A leading Chinese human rights lawyer went on trial Monday for inciting subversion, in a case which sparked an international outcry after claims he was tortured.

Xie Yang, who had worked on numerous cases considered politically sensitive by China’s ruling Communist Party, was among hundreds of legal staff and activists detained in summer 2015.

The “709 crackdown” — named after the date of the first disappearance on July 9 — was the toughest against civil society for years.

The majority were released on bail, but last year courts found six of them guilty of serious crimes, with sentences ranging from no additional jail time to seven years in prison.

The fate of three leading rights lawyers, including Xie, is unclear. Here are their stories:

Xie Yang 

Police in the southern city of Changsha detained Xie on July 11, 2015, placing him under “residential surveillance” — a form of detention where suspects can be held incommunicado for six months — before formally arresting him.

Xie had worked on numerous politically sensitive cases, such as defending mainland supporters of Hong Kong democracy activists.

He told his lawyers in early 2017 that police had “extensively employed sleep deprivation, long interrogations, beatings, death threats, humiliations” to try to force him to confess to wrongdoing and incriminate colleagues, according to US-based charity Chinese Human Rights Defenders.

But at the start of his trial Monday, a transcript from the Changsha Intermediate People’s Court said Xie denied being tortured.

The court also said Xie admitted having experienced “brainwashing” in Hong Kong and South Korea in order to “overthrow the existing system and develop Western constitutionalism in China”.

Li Heping 

Li, a partner at the Beijing Global Law Firm, has been a vocal critic of the communist party since the late 1990s.

A devout Christian and supporter of religious freedom, Li has defended members of the banned Falungong movement as well as environmentalists and victims of forced eviction.

Li went missing on July 10, 2015 and the following January was charged with “subversion of state power”.

His wife Wang Qiaoling said his treatment has left him suffering psychological damage.

A court in Tianjin on April 28 sentenced Xie to a three-year suspended sentence following a secret trial.

Li’s current status is unclear. Since his sentencing, his wife told AFP she has not heard from him.

Wang Quanzhang

Wang, a lawyer with the now defunct Beijing Fengrui law firm, specialised in cases involving farmers’ land rights, labour camps and criminal rights.

The state-run Xinhua news agency accused his firm of running a “criminal syndicate” and serving as a platform for masterminding illegal activities to incite “social disorder.”

Fengrui had frequently defended victims of sexual abuse, members of banned religious groups and dissident scholars, among others.

Wang was charged in January 2016 with “inciting subversion of state power” and “picking quarrels and provoking troubles”. He is being held in a detention centre in Tianjin and has been denied access to a lawyer, according to rights groups.

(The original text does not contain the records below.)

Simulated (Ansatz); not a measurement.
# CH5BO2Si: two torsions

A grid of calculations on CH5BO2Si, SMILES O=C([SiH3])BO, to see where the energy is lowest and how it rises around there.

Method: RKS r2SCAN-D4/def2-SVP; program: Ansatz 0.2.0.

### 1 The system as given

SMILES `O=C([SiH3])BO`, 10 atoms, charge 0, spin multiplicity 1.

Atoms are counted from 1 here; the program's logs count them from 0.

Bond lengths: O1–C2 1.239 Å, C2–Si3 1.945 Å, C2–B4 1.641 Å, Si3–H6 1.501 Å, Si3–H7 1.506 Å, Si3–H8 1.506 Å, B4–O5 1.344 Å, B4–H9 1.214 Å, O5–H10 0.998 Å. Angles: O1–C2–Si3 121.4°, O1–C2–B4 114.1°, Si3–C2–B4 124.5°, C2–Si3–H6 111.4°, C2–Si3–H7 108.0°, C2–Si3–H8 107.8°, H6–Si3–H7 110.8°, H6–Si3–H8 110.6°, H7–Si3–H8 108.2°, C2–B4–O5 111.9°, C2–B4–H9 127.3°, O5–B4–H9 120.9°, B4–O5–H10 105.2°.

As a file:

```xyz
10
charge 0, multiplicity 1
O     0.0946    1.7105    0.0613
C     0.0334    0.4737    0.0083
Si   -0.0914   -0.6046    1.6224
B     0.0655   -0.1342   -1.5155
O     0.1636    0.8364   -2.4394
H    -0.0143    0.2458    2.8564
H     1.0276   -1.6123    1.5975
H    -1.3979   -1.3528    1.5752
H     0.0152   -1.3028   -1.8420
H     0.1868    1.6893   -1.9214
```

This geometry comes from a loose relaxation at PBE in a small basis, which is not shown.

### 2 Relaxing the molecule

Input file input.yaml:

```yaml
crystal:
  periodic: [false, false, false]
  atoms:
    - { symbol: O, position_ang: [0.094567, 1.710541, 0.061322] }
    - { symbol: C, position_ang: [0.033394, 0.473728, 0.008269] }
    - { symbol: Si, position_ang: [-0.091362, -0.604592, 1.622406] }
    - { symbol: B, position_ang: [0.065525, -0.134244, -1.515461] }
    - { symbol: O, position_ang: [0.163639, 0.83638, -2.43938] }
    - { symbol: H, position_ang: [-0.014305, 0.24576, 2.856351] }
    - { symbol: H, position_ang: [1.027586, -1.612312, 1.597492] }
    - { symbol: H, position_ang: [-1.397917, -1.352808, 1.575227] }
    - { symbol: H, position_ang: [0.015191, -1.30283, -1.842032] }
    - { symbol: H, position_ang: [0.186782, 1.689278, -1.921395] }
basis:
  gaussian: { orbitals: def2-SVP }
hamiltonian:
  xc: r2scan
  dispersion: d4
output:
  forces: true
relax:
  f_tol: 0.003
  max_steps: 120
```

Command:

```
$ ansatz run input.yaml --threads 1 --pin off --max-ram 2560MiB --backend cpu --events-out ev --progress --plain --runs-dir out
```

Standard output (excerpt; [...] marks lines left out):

It is not known when he will stand trial.

What will their fate be?

Courts are tightly controlled by the communist party, with guilty verdicts in 99.9 percent of criminal cases.

Out of the 19 known trials of human rights activists and lawyers in 2016, 16 were convicted of “political” offences such as subversion and inciting subversion.

In an annual report in March, Chief Justice Zhou Qiang cited the harsh punishments imposed on rights defenders as the legal system’s top accomplishment last year.

The cases were meant to “further discredit the human rights lawyers”, said Patrick Poon, China researcher for Amnesty International.

But the crackdown did not seem to have scared people away from the work. “There are still quite a lot of people … doing advocacy.”

One of them was attorney Jiang Tianyong, who disappeared last November while trying to visit the wife of a detained lawyer. Police say he is under residential surveillance. His relatives say they have not heard from him.